What is "history"? And what is involved in historical research? Simply put, History is the sum total of human actions, thoughts, and institutions, arranged in temporal order. We are interested in understanding history for a couple of reasons.
Firstly, we are interested in knowing how people lived and thought in times and settings very distant from our own. Understanding this first kind of thing has a lot in common with ethnography or interpretive research; when we uncover what we can of the circumstances, actions, and symbols of a group of people, and we try to reconstruct their mentality and their reasons for acting as they did. For example, what was it like to be a medieval baker, actor or wife?
Secondly, we are interested in the concrete social arrangements and institutions that existed at various points in time. For example, we would like to know how tax collecting worked in rural China. Understanding such kind of thing requires careful study of existing records that permit inferences about how basic institutions worked. Examples include bodies of law, charters, social records, and the like.
Thirdly, we are interested in the dynamics of change. For example, the reasons for the rise and fall of the Roman Empire, the reasons for a rash of peasant rebellions in 18th-century Russia, the reasons for the occurrence and characteristics of the Industrial Revolution. Understanding the third kind of thing has to do with identifying dynamic causal processes of the sort that the social sciences study; why legislatures tend towards certain kinds of institutions and behaviours, why bureaucracies tend towards rigidity, why people are susceptible to extremism.

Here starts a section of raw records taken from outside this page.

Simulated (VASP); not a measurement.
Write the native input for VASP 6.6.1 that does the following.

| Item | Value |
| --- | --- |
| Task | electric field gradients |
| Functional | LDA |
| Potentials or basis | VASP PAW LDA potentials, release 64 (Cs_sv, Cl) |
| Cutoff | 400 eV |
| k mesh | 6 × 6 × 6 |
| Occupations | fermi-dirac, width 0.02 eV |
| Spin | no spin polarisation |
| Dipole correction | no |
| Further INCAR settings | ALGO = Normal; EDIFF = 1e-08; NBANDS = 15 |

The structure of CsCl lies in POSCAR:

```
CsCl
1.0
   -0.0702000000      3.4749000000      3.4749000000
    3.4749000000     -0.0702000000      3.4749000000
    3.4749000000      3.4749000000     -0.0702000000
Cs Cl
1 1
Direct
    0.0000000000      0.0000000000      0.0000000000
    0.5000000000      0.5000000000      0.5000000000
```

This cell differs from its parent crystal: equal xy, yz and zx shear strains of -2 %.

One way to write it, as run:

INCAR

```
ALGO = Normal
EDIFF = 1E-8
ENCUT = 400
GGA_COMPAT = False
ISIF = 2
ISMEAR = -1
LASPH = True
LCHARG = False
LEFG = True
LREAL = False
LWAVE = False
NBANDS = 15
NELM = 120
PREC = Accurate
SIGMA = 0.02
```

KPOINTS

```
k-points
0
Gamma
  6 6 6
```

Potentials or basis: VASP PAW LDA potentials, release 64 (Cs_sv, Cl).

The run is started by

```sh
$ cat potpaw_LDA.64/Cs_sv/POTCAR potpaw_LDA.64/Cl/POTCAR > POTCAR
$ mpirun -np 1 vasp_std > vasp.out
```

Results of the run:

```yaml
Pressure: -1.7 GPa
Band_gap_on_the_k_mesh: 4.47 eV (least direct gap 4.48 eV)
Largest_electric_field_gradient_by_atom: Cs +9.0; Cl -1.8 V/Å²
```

Fourthly, we are interested in the quantitative assembly of historical data, like population, economic activity, and other kinds of social data. Understanding the fourth kind of thing requires discovering data sources in the historical records and archives that permit estimation of things like marriage rates, grain prices, or church membership totals. And then this data is analysed and presented in convincing ways using established methods in social science quantitative methodologies.
WHAT THE HISTORIAN DOES
What are the intellectual tasks that define the historian's work? It will be useful to offer several simple answers to this foundational question:
Firstly, historians are interested in providing conceptualizations and factual descriptions of events and circumstances in the past. This effort is an answer to questions like these: “What happened? What was it like? What were some of the circumstances and happenings that took place during this period in the past?” Sometimes this entails simply reconstructing a complicated story from scattered historical sources.
Secondly, historians often want to answer “why” questions: “Why did this event occur? What were the conditions and forces that brought it about?” This body of questions invites the historian to provide an explanation of the event or pattern which he or she describes. And providing an explanation requires, most basically, an account of the causal mechanisms, background circumstances, and human choices that brought the outcome about. We explain an historical outcome when we identify the social causes, forces, and actions that brought it about, or made it more likely.
Thirdly, and related to the previous point, historians are sometimes interested in answering a “how” question: “How did this outcome come to pass? What were the processes through which the outcome occurred?” How did the Prussian Army succeed in defeating the superior French Army in 1870? How did Truman manage to defeat Dewey in the 1948 US election? This too is an explanation; but it is an answer to a “how possible” question rather than a “why necessary” question.
Fourthly, historians are often interested in joining together the human meanings and intentions that underlie a given complex series of historical actions. In other words, they want to help the reader make sense of the historical events and actions, in terms of the thoughts, motives, and states of mind of the participants. For example: Why did Napoleon III carelessly provoke Prussia into war in 1870? Answers to questions like these require interpretation of actions, meanings, and intentions of individual historical actors; and of historical cultures made up of whole populations. This aspect of historical thinking is “hermeneutic,” interpretive, and ethnographic.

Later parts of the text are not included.